Legislation encourages school districts to provide students with a wide variety of career-based experiences — State lawmakers approved a new law this year encouraging Tennessee school districts to provide their students with a wide variety of career-based experiences to help them make informed decisions about future careers. Public Chapter 527 calls for more on-the-job training for students, as well as opportunities to build professional relationships and learn about workplace expectations. Examples are job shadowing, internships, and field trips to businesses. It also encourages school districts to work with local industry to help facilitate these opportunities.
New law seeks to address shortage of teachers — A new law has passed to help Local Education Agencies (LEAs) fund a “Grow Your Own” scholarship program. The program helps train high school students and non-teaching staff to become certified teachers in a three-year program at a higher education institution.
The Grow Your Own Program has been implemented in Clarksville Montgomery County Schools in partnership with Austin Peay State University and has proven to be an effective pipeline for LEAs to fill open teaching positions. Last year, there were 1,123 teacher vacancies reported in Tennessee, leaving over 20,000 students without a certified teacher.
Public Chapter 587 authorizes the commissioner of education to grant a waiver to a requesting LEA exempting them from the average class size standards to assist the LEA in funding a Grow Your Own Program. By increasing the class size across the district by one or two students, districts can significantly reduce the number of teaching positions and use those savings to develop their own teachers.
Legislation calls for Commissioner of Education to develop transition plan for ASDs — Legislation requiring the Commissioner of Education to develop a transition plan for the return of schools in the state’s Achievement School District (ASD) to their local school districts was passed in 2020. Public Chapter 777 calls for the Commissioner of Education to develop a plan to transition the schools back to local education agencies by 2024-2025 and to submit it to the House and Senate Education Committees by January 1, 2021. It follows an announcement by Commissioner Penny Schwinn earlier this year regarding the transitioning of ASD schools back to their local districts.

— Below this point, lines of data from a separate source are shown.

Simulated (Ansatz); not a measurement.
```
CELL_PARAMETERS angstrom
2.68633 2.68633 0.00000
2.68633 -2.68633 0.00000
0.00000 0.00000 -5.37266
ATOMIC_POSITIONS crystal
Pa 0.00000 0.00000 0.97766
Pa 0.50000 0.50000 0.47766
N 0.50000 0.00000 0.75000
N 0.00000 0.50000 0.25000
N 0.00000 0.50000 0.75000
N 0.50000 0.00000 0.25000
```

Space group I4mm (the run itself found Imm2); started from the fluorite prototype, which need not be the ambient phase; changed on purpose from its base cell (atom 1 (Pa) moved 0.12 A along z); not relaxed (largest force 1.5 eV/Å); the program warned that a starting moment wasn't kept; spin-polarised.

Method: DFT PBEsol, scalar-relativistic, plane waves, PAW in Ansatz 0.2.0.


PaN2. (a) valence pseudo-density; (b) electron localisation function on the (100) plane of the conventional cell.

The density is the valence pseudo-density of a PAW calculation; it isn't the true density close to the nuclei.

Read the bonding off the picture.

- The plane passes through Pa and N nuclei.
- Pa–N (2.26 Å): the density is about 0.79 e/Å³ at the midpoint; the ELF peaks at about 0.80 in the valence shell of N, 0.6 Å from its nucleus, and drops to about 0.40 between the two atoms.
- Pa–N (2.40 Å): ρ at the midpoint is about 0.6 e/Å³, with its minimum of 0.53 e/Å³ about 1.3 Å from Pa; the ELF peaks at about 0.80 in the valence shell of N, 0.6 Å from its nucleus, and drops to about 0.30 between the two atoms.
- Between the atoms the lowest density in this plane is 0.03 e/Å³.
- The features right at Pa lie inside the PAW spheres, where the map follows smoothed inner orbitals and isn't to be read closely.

The ASD was established as a local education agency within the Tennessee Department of Education by the Tennessee First to the Top Act in 2010, with schools launching in 2012. The act gave the Department of Education authority to move schools in the bottom five percent in achievement in Tennessee into the ASD to help improve student progress. Since the district has been in place, some ASD schools have done well while others have not.
The legislation gives lawmakers the information needed to ensure that policy decisions made provide students in the ASD with the best opportunities to succeed as the transition plan is developed.